Turkey supports Ukraine's territorial integrity: Erdogan tells Zelenskyy

AP , Saturday 26 Mar 2022

Turkish President Recep Tayyip Erdogan spoke to Ukraine's Volodymyr Zelenskyy by telephone, discussing the situation in Ukraine and negotiations between Moscow and Kyiv, Erdogan's office said late Friday.

Turkey-Ukraine
A man rides a bicycle as black smoke rises from a fuel storage of the Ukrainian army following a Russian attack, on the outskirts of Kyiv, Ukraine, Friday, March 25, 2022. AP

Erdogan told his counterpart that he had raised Turkey's support for Ukrainian territorial integrity at a recent NATO summit, where he had relayed the diplomatic efforts made by Turkey in one-one-one meetings with other leaders, according to a statement from the Turkish presidency.

Ankara, which has close ties with both Russia and Ukraine, has positioned itself as a neutral party, seeking to facilitate negotiations between the warring sides.

Meanwhile, Russian forces in Ukraine appear to have shifted their focus from a ground offensive aimed at Kyiv to instead prioritizing what Moscow calls the liberation of the contested Donbas region, suggesting a new phase of the war.

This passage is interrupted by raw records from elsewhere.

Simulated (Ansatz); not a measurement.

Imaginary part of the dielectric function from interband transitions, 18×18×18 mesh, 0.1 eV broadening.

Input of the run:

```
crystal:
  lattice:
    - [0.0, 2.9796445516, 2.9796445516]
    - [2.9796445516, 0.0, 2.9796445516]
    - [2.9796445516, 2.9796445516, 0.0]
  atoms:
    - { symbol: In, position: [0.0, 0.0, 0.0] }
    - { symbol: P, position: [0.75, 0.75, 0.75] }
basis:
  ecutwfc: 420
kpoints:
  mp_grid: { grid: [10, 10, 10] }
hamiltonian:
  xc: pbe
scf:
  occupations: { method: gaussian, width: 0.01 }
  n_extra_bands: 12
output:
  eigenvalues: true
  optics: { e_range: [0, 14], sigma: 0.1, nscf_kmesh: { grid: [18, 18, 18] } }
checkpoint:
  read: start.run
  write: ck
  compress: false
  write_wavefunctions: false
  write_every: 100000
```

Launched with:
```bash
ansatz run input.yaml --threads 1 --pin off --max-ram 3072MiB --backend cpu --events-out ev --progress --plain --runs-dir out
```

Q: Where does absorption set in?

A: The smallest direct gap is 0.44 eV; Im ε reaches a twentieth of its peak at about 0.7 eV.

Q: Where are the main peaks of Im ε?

It appears too early to know whether this means President Vladimir Putin has scaled back his ambitions in Ukraine, but Russian military moves this week indicate a recognition of the surprisingly stout Ukrainian resistance. Russian-backed separatists have controlled part of the Donbas region of eastern Ukraine since 2014.

Ukrainian President Volodymyr Zelenskyy on Friday again appealed to Russia to negotiate an end to the war, but he said Ukraine would not agree to give up any of its territory for the sake of peace.

Putin's forces are under great strain in many parts of the country, and the United States and other countries are accelerating their transfer of arms and supplies to Ukraine. In recent days, U.S. officials have said they see evidence of Ukrainian defenders going on the offensive in a limited way in some areas.

Putting a positive face on it all, the deputy chief of the Russian general staff said his forces had largely achieved the ``main objectives'' of the first phase of what Moscow calls a ``special military operation'' in Ukraine.